Inside Out Outside Edition

This past summer, Pixar’s Inside Out really turned on the waterworks for people of all ages, and the film has ended up on a lot of year-end Top 10 lists for the films of 2015 (including some of ours coming this week). It should come as no surprise that the movie about feelings really gets our own feelings stirring, but what might be a little surprising is that Inside Out without the feelings will still deliver a bit of an emotional gut punch.

A University of Utah film student has put together an Inside Out Outside Edition that uses only the scenes outside of Riley’s mind, without the feelings to let us know what’s going inside her head. And you might be amazed at how well these scenes still work. Check it out below!

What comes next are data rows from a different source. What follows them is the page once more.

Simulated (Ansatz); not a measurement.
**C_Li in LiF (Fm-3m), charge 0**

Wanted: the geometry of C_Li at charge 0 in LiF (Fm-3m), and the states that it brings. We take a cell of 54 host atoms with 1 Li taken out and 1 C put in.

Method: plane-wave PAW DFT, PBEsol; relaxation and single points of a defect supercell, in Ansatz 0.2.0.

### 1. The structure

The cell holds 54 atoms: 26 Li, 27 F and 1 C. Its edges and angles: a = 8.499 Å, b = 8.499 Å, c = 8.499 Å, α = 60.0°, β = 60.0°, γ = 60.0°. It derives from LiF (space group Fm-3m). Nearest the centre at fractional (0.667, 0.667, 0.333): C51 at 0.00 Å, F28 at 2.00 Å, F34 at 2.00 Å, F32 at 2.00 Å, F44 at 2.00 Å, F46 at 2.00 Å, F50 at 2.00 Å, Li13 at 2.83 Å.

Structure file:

Here’s Inside Out: Outside Edition from Jordan Hanzon (via EW):

The magazine calls attention to co-director Pete Docter’s inspiration to make Inside Out, which came from his daughter Ellie. Docter says his daughter went from being a mischievous little girl to being very quiet and reserved when she came into her pre-teen years, prompting him to say “Wow, that’s so unlike her, what’s going on her brain?”

And when you’re watching Inside Out unfold without the emotions to really key you into what’s going on inside her head, you’re left wondering what’s bothering Riley, just like her parents. It’s not exactly a big mystery since we know that the family just moved to San Francisco, and that can be hard on any kid, but when you see some of these scenes strung together, it really illustrates what the roller coaster of emotions can be like from time to time.

And while we’re on the subject of Inside Out, writer Jason Bailey at Flavorwire has dissected a scene from the film that he believes kept the movie from being great enough to make his year-end list. This is the scene in question:

As Bailey notes in his article on the matter:

“It traffics in the most tiresomely retro notions of gender roles, up to and including a goddamn toilet seat joke, operating under the assumption that all grown men are obsessed with sports and all women are obsessed with men from the covers of Harlequin Romances.”

Personally, I think the movie overcomes the shortcomings of this scene in the long run, but his criticism is certainly valid. It’s almost as if Pixar took the easy way out for the parents’ emotions so they wouldn’t have to get too complex with how adult emotions work. This is a kids movie after all, but as Bailey also notes, “The point is, this is a kid’s movie, and these things influence the way those youngest of audiences see the world around them.”